Partnering with Incentive Research Foundation (IRF) and Financial & Insurance Conference Professionals (FICP)—two organizations with a huge focus on incentive travel—along with Oxford Economics, SITE recently released the second annual Incentive Travel Industry Index.

“Incentive travel’s unique contribution to building corporate culture is probably the single biggest story emerging from this year’s Incentive Travel Industry Index (ITII),” said John Iannini, vice president, business travel and meetings & events, Melia Hotels International, and SITE Foundation president. Here are some key findings:

The benefits of soft power

While increased sales/profits and productivity were cited as the top two benefits of incentive travel programs, soft-power objectives such as improved engagement, enhanced customer satisfaction, improved retention, better relationship building and increased mindshare ranked close behind them.

The corporate world has never been as focused on culture, mission, vision, and values,” said Iannini. “This is backed up by articles in major business publications including the Harvard Business Review and in the Business Roundtable statements on August 19, that effectively redefined the nature of the corporation taking it way beyond profit and highlighting all the soft power elements as well,” he said.

Experience is king

“Memories created on an incentive travel program allow groups to share a common thread or theme that builds and reinforces corporate culture in ways that they can share via their social media outlet,” said Iannini.

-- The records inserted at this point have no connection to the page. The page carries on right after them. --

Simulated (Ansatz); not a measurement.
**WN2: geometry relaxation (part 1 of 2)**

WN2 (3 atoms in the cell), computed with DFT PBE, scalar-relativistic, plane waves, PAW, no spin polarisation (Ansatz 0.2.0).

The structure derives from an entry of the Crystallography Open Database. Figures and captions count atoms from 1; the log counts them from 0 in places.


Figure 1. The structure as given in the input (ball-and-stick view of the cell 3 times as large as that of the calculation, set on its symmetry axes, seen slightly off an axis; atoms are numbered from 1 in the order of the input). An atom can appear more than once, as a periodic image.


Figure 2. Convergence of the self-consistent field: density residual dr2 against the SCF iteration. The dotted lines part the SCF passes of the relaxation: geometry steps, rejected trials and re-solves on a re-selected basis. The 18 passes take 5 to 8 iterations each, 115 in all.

Respondents ranked offering one-of-a-kind, exclusive experiences number one among actions companies take when competing for incentive travel contracts.

Feedback is the true measurement

Additionally, the survey reported that participant satisfaction or feedback ranked above ROI and ROO in terms of effectiveness in demonstrating the value of a program to senior management.

Budgets grow

In 2019, 42% of incentive travel budgets were up; 27% remained the same, and only 20% dropped as compared with last year. The trend is projected to continue with 53% of 2022 budgets expect to increase, 30% to remain unchanged and only 17% to drop.

Wellness tops activity trends

Wellness is the biggest trend in program activities, jumping from a 41% inclusion in 2018 and 2019 programs to a projected 64% in 2020 and 2021. Teambuilding and networking events, while still important, are projected to decline from 67% currently to 59% in the next two years. Learning and development unique to the destination is projected to remain at 61%; inclusion of spouses is expected to decline slightly from 60% to 59% and mandated activities are projected to decline from 51% to 34%. In addition, golf and other competitive sports are projected to drop from the current 37% to 26%.